City & Corporate: Sunday secret to merger success
Anthony Hilton, PR Week UK, Friday, 14 November 2008, 12:00am,
It is one of the common strategies in financial PR to attack at the weekend. The Germans discovered in WW2 that there was considerable advantage to be gained from making a move when the opposing leadership was away from its HQ and out of touch.
PR works on the same principle through the Sunday papers. An adroitly timed and planned release can capture coverage in the Sunday business sections to set the agenda and catch the target off guard. The opposition finds it hard to muster a coherent response in time. The attackers appear purposeful, while the defenders appear to be plodders.
Sir Peter Burt and Sir George Mathewson were the driving forces behind the Bank of Scotland and Royal Bank of Scotland respectively until the earlier part of this decade. Advised by Neil Bennett of Maitland (himself a distinguished former City editor of The Sunday Telegraph), they made public their intention to seek to derail the Lloyds TSB takeover of HBOS last weekend. Their initial charge, with pages of coverage and barely a word from the other side, must have succeeded beyond their wildest dreams.

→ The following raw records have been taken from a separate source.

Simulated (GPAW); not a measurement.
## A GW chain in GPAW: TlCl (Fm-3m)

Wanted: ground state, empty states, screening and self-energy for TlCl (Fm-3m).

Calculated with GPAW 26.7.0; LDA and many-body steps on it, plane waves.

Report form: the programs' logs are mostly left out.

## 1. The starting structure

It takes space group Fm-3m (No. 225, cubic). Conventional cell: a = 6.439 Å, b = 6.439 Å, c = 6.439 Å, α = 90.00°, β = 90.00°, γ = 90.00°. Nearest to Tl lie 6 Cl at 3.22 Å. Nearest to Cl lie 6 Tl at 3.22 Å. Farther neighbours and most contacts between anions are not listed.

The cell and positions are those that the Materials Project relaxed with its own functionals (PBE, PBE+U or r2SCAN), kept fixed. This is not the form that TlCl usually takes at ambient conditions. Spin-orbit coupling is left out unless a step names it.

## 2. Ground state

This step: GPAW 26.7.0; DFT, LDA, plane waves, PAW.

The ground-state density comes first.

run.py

The other trick of such attacks is not to overreach. Trying to grab too much is dangerous because it can lead to a collapse of credibility. Burt and Mathewson would have been much less effective if they had claimed they were going for a full takeover of HBOS. They set themselves a much more limited, but attainable, target of blocking the proposed deal and changing management. They need just 10 per cent of shareholders to call for an EGM to challenge management. They need the support of just 25 per cent to block the takeover at a meeting of HBOS shareholders on 13 December. Both those targets look intriguingly within reach.
Having been put so firmly on the defensive, the challenge for Lloyds TSB and HBOS is to know how to regain the initiative. Their early remarks seem designed to kindle fear by warning of the dire consequences if the merger does not go through. Negativity is a difficult sell but it may be the best they can do.
Anthony Hilton is City commentator on London's Evening Standard.